Viacom Reports Quarterly Revenues Return to Growth


Viacom Inc. today reported financial results for the first quarter of fiscal 2017 ended December 31, 2016 and provided an update on strategic priorities.

Bob Bakish
Bob Bakish, President and Chief Executive Officer, said, "Today we share a strategy that will enable Viacom to realize the full potential of its premier global portfolio of entertainment brands. Building on our leading domestic and growing international footprint, this strategy will expand the depth and reach of our flagship brands across multiple platforms and around the world, while also providing for more competitive differentiation and increased adaptability for our business overall. There is much work to be done, but we are confident we have the plan and people to take our brands to greater heights and build a bright future for our company.”

“Viacom’s first quarter results reflect improvement in our core businesses, with increases in revenues and operating cash flow, continued strong international performance, including initial contributions from the acquisition of Telefe, and a return to positive growth in affiliate revenues. We are already benefiting from changes made early in the second quarter and seeing green shoots in our strongest businesses, as well as those that are poised for a turnaround. As we implement our strategy across the company, we believe we can drive significant value for shareholders.”

Revenues in the first fiscal quarter were $3.32 billion, an increase of 5%, or $170 million, compared to the previous year. This increase reflects improved theatrical revenues, a return to growth in domestic affiliate revenues, continued strength internationally and ancillary revenue growth. Operating income declined 16% to $706 million, and adjusted operating income declined 11% to $748 million. Reported operating income reflects restructuring costs related to executive severance incurred in the first fiscal quarter. Net earnings attributable to Viacom declined to $396 million, and adjusted net earnings attributable to Viacom declined to $413 million. Diluted earnings per share for the quarter declined to $1.00, and adjusted diluted earnings per share to $1.04.


MEDIA NETWORKS

Media Networks revenues increased 1% to $2.59 billion. Excluding the adverse 2% impact of foreign exchange, worldwide revenues increased 3%, including a 1-percentage point favorable impact from the acquisition of Telefe. Domestic revenues remained flat at $2.06 billion, while international revenues grew 5% to $534 million.

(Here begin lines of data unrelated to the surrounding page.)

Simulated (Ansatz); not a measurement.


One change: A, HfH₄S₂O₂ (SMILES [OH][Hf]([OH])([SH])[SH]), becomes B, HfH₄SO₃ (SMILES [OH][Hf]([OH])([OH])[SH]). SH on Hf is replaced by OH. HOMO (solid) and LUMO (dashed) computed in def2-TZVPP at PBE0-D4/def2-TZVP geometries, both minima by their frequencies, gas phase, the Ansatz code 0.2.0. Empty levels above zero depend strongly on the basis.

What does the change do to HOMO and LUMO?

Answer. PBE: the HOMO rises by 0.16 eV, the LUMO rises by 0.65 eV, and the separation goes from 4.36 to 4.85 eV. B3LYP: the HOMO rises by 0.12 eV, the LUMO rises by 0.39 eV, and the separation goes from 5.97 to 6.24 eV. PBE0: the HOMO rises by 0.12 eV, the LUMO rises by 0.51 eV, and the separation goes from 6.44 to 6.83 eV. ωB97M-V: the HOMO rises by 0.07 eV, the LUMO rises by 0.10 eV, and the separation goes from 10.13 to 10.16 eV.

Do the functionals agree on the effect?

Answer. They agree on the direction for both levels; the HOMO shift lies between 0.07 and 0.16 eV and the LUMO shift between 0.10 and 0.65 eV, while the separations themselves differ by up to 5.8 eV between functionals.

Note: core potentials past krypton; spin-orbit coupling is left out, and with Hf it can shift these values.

Affiliate revenues improved 2% to $1.14 billion, with domestic and international affiliate revenues increasing 2% to $985 million and 3% to $159 million respectively. The increase in domestic revenues reflects rate increases and the impact of SVOD and other OTT agreements, partially offset by a modest decline in subscribers. The increase in international revenues reflects the impact of rate increases, subscriber growth and new channel launches, as well as SVOD and other OTT agreements. Excluding an unfavorable 9-percentage point foreign exchange impact, international affiliate revenues increased 12%.

Advertising revenues declined 2% to $1.29 billion, as a 1% increase in international advertising revenues was more than offset by a 3% decrease in domestic advertising revenues. The decline in domestic advertising revenues reflects softer ratings at certain networks, but were positively impacted by higher pricing. Excluding a 15-percentage point unfavorable impact of foreign exchange, international advertising revenues increased 16%, driven by the acquisition of Telefe and growth in Europe.

Ancillary Revenues increased 20%, to $151 million in the quarter. Domestic ancillary revenues increased 10%, principally driven by higher home video sales. International ancillary revenues increased 33%, reflecting growth in consumer product revenue.

Media Networks reported adjusted operating income of $987 million, compared to $1.06 billion in the first fiscal quarter of 2016, representing a decline of 7% and reflecting increased programming expenses.



Performance highlights:
  • Nickelodeon extended its winning streak in all major kids’ demos (#1 with kids 2-11 and kids 2-5 for six quarters), taking the #1 spot with ages 6-11, its best performance in this demo in five years. Nickelodeon’s performance this quarter was buoyed by the launch of more than 140 new episodes of new and returning series and specials
  • MTV closed the quarter with a strong December, showing its first ratings growth since 2014
  • At Comedy Central, The Daily Show wrapped the year on a ratings high for Trevor Noah, driven by debate and election coverage. The show was #1 with millennial men for the 5th consecutive quarter and ranked #2 with all millennials for the first quarter
Domestic advertising revenue performance improved 500 basis points versus Q4 2016
International revenues increased 5%, with gains in advertising, affiliate and ancillary revenue

FILMED ENTERTAINMENT

Filmed Entertainment revenues grew 24% to $758 million. The increase was primarily driven by improved theatrical revenues of $192 million, an increase of 104%. Domestic theatrical revenues increased 128% and international theatrical revenues increased 73%. Foreign exchange had a 3-percentage point unfavorable impact on international theatrical revenues.